Galaxy Size Evolution
Massive galaxies at high redshift (z>2) are observed to be substantially more compact — by factors of three to five — than present-day galaxies of equivalent stellar mass. A 10^{11} solar mass elliptical galaxy at z~2 has an effective radius of ~1 kpc compared to ~5 kpc for a present-day counterpart. Standard ΛCDM explains this through 'inside-out' growth: compact high-redshift galaxies grow by accreting smaller satellites that deposit stars at larger radii through minor mergers, progressively puffing up the effective radius while adding little stellar mass. However, the required rate and character of minor mergers at each epoch remain in tension with observed merger rates, and the smoothness of the inferred size growth requires an implausibly steady supply of appropriately sized satellites arriving at the right radii. Successive Collision Theory provides an alternative growth mechanism through the evolution of the angular momentum distribution. Early galaxies were kinematically compact because the angular momentum inherited at formation was concentrated in the inner regions near the collision node seed, producing high central surface densities.

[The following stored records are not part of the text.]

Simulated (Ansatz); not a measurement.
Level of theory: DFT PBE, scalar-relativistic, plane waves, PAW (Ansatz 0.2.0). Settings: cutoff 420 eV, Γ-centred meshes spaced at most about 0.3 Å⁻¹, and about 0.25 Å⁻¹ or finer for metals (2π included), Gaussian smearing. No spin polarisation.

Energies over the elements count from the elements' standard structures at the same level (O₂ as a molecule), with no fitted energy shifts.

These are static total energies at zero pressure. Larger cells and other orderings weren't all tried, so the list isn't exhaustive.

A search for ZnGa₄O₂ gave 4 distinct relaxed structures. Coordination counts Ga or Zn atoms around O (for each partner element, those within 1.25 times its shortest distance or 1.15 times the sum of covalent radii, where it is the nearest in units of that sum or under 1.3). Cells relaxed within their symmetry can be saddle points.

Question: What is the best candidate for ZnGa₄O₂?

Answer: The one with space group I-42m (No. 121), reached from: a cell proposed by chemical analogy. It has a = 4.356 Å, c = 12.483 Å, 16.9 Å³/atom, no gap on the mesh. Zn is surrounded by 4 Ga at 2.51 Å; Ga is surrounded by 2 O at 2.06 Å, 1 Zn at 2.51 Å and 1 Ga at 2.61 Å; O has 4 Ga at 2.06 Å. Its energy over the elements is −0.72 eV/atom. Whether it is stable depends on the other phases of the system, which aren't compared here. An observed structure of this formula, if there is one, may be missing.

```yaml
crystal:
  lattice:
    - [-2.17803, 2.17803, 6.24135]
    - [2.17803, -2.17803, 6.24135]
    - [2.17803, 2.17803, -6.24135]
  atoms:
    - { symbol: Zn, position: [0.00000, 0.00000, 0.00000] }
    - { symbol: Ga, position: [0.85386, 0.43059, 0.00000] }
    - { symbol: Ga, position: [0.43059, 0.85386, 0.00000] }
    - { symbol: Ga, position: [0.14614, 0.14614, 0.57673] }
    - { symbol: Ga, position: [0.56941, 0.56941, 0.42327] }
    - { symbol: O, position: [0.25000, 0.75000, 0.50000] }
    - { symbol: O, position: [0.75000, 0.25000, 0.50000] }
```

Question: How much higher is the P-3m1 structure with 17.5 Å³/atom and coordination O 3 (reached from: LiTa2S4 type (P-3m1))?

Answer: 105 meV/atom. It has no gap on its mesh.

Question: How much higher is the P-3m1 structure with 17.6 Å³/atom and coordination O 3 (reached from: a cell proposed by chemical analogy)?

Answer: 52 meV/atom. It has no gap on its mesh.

As cosmic time advances, the tensor mesh dissipation weakens the hierarchical gravitational binding above the galaxy scale, reducing the confinement of angular momentum within the galaxy's potential well. Gas and stellar streams that were previously bound within the inner regions of the galaxy — held by the deep potential reinforced by parent-frame gravitational superposition — gradually expand outward as the effective potential softens. This gravitational expansion is not a dramatic event but a slow, continuous puffing driven by the secular weakening of the parent-frame binding. Simultaneously, ongoing accretion from the filamentary network deposits material preferentially at large radii — not because of satellite mergers but because the angular momentum of the accreted material, set by the filament's angular momentum inheritance, places infalling gas on orbits that circularize at radii well outside the existing stellar mass. The combination of gradual potential softening and angularly supported accretion at large radii produces the observed compact-to-extended size evolution without requiring fine-tuned satellite merger rates.